Explore south central Vietnam on bicycle

By Tam Linh   August 9, 2020 | 05:14 am PT
A group of cyclists rode 1,000 kilometers along the south central coast of Vietnam in April-May and indulged themselves in beautiful landscapes.
Explore south central Vietnam on bicycle

The group led by Diem Dang Dung stopped by bougainvillea bushes for a picture in Ho Tram, a beach area in the southern province of Ba Ria-Vung Tau.

Dung (on the far right) and his companions embarked on an 11-day trip to south central Vietnam.

Explore south central Vietnam on bicycle

One of the riders on a road in Ho Coc, a beach area also in Ba Ria-Vung Tau.

Dung said there was a strong headwind so it was strenuous to ride the first 50 kilometers.

Ba Ria-Vung Tau is home to the popular coastal town of Vung Tau and Con Dao islands, which were named in a list of nine best "paradise" islands in the world to escape by U.S. Vogue, a fashion and lifestyle magazine, last year.

Explore south central Vietnam on bicycle

Cape Ke Ga in Binh Thuan Province’s Ham Thuan Nam District is famous for its pristine beach but with huge rocks.

One of the main attractions is a lighthouse around 500 meters from shore. Designed by the French during the colonial era, it is the tallest and oldest lighthouse in Vietnam.

Explore south central Vietnam on bicycle

Dung's group reached Mui Ne fishing village, also in Binh Thuan and a 90-minute ride from Cape Ke Ga.

Explore south central Vietnam on bicycle

Unlike what Dung had imagined about a white Bau Trang (White Bau), this sandhill in Binh Thuan is yellowish under the sunshine.

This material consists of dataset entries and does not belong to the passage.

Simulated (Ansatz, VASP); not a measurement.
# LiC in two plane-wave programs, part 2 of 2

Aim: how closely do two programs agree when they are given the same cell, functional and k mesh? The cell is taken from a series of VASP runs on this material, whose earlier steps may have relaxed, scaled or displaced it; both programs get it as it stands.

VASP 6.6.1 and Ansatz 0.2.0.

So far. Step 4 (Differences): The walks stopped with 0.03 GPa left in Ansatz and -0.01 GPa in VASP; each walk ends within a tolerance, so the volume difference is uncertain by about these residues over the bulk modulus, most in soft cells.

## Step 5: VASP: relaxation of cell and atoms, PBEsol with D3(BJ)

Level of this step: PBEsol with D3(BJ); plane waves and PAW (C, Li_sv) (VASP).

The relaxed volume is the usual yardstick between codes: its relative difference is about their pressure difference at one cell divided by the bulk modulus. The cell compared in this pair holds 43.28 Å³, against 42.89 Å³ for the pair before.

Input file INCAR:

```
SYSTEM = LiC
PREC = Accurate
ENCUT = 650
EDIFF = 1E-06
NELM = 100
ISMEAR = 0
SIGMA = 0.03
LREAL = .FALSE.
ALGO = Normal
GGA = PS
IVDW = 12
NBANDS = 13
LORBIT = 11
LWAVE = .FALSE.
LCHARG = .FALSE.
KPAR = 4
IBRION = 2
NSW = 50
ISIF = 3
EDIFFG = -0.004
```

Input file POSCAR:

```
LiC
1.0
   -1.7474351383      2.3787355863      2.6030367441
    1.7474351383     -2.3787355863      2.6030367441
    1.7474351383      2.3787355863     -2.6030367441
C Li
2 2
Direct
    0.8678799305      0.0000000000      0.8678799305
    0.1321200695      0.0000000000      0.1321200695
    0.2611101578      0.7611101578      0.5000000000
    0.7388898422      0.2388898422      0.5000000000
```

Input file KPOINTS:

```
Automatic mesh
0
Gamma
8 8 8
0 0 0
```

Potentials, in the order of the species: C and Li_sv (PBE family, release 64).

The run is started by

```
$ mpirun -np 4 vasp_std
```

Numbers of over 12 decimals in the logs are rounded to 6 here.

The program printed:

Explore south central Vietnam on bicycle

Trees on both sides of DT716 Street along the coast in Binh Thuan's Tuy Phong District provide shade for the cyclists. There is an untouched beach at the end of this road.

"It is easy to cycle slowly and sightsee,” Dung said.

Explore south central Vietnam on bicycle

The cyclists’ next destination, Mui Dinh in Ninh Thuan Province.

To reach the beach, the group had to walk about a kilometer on the sand without their bikes, which they parked at a local resident’s home.

There are only a few families living near Mui Dinh beach, and they took the visitors on a boat ride, helped them set up a camp and cooked food for them.

Explore south central Vietnam on bicycle

In Phan Rang Town also in Ninh Thuan, the group was welcomed with an idyllic landscape. “I felt lost in the landscape of the region, surrounded by endless rivers and rice fields," Dung said.

Besides its pristine beaches and herds of white sheep, Phan Rang is also famous for its cuisine, especially fish cake noodle soup.

Explore south central Vietnam on bicycle

A member of the group stands in front a Cham tower called Po Klong Garai in Phan Rang. The tower is located in a complex with similar-looking structures that was built in the 13th century. Still intact, it is used by the local Cham as a place of worship.

In Ninh Thuan, visitors can also explore vineyards and wind power fields.

Explore south central Vietnam on bicycle

Vinh Hy Bay lies between Ninh Thuan and Khanh Hoa provinces, the latter being home to famous beach town Nha Trang. The five-kilometer road along it has the sea on one side and mountains on the other.

Explore south central Vietnam on bicycle

After spending a night in Nha Trang, the group headed to Phu Yen Province. Dai Lanh beach lies in between Khanh Hoa and Phu Yen provinces.

The sea here with its gentle waves can be accessed through two large passes, Ca in the north and Co Ma in the south.

Explore south central Vietnam on bicycle

Dung had heard about Bai Xep beach in Phu Yen, where famous Vietnamese movie Toi thay hoa vang tren co xanh (Yellow Flowers on the Green Grass) was shot, but it was his first visit to it.

From here, the group rode to Quy Nhon Town in Binh Dinh, the final destination.

It is typically sizzling hot along the south central coast in April and May, which was when the group made its trip.

“Whenever we rode in the day, we would become exhausted quickly because of dehydration,” Dung recalled.